As Amazon and the European Parliament disagree over who should represent the US company at a parliamentary committee on 26 June, European trade union UNI Europa urges Amazon to send an executive from its S-team with responsibility for working conditions in its warehouses.
Oliver Roethig, Regional Secretary of UNI Europa, commented: “We object to Amazon’s repeated proposal to have non-executive staff attend the proposed hearing before the EMPL committee in the European Parliament. European Amazon employees are subject to adverse practices and policies. These include resistance to productive engagement with trade unions, surveillance and algorithmic management, and the recent return to office mandate. These decisions are not made in Luxembourg. They are made at the highest echelons of Amazon’s management structure: the S-Team. We demand that Amazon make available S-Team members to be held accountable by the Committee.”
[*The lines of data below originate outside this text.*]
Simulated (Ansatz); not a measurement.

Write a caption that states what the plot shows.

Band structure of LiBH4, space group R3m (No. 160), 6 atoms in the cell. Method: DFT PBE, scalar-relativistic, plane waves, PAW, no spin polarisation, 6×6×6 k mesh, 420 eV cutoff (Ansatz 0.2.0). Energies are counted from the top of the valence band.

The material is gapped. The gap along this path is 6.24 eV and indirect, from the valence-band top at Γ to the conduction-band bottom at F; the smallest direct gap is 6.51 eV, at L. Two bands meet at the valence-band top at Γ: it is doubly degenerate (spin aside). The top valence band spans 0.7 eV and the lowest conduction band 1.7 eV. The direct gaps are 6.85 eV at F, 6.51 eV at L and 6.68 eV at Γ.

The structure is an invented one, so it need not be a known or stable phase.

As Euronews reported, the EMPL committee had asked London-based Senior Vice President Russell Grandinetti, a member of Amazon’s highest management structure, the S-team, to appear before it. Amazon responded that two other senior officials – Luxembourg-based Stefano Perego, vice president of international operations and global operations services, and Lucy Cronin, a Dublin-based vice president for EU public policy – would be better placed to answer the committee’s questions on working conditions. However, the Committee rejected these speakers as “they don’t meet the required level of seniority”.
The hearing will see testimonies from Oliver Roethig, Regional Secretary of UNI Europa, Monika Di Silvestre, trade union secretary of UNI Europa affiliate ver.di and Magda Malinowska, warehouse worker of Amazon Poland, member of Workers’ Initiative trade union.
Silke Zimmer, member of UNI Europa affiliate ver.di’s Federal Executive Board, said: “Amazon doesn’t ensure good and safe work – and it refuses to recognise workers’ will to collectively bargain in Germany. This stands in stark contrast to our fundamental democratic values and social model. We are glad to see that the Parliament is taking active steps to hold Amazon accountable.”
Since the ban of its lobbyists from the European Parliament over 15 months ago, Amazon has further increased its lobby spending to a record level of 7 million euros, making it the second largest EU lobby spender (tied with Microsoft and Apple). According to research by Corporate Europe Observatory, the company has had at least 69 meetings with MEPs despite the lobby ban. (These numbers are based on self-reporting by MEPs; in reality, the number is likely much higher.)
The hearing will be livestreamed here.
Background
In February 2024, over 30 trade unions and civil society organisations, including UNI Europa, Corporate Europe Observatory, the ETUC, LobbyControl and SOMO, sent a joint letter to European Parliament President Roberta Metsola in support of the removal of Amazon’s access badges. The badges were eventually withdrawn – until Amazon lobbyists would attend a future hearing at the European Parliament and host a parliamentary delegation at Amazon warehouses.
Amazon’s track record, marred by allegations of exploitative labour practices, antitrust violations, tax dodging and environmental negligence, has drawn sharp criticism from trade unions and advocacy groups worldwide. The mounting pressure on Amazon has coalesced in the Make Amazon Pay campaign, which has mobilised strikes and protests every year for the past five years on Black Friday, 28 November 2025.
In January 2023, the first international study of Amazon workers in major markets found that Amazon’s performance monitoring system makes workers feel “stressed, pressured, anxious, like a slave, robot and untrusted”. Over half of Amazon workers surveyed say Amazon’s monitoring systems have had a negative impact on their health (51%) and their mental health (57%). In response, in May 2024, over 20 leaders of major trade unions across Europe, representing over eight million workers, called on European data protection authorities to ramp up oversight over Amazon’s abusive – potentially illegal – data surveillance practices.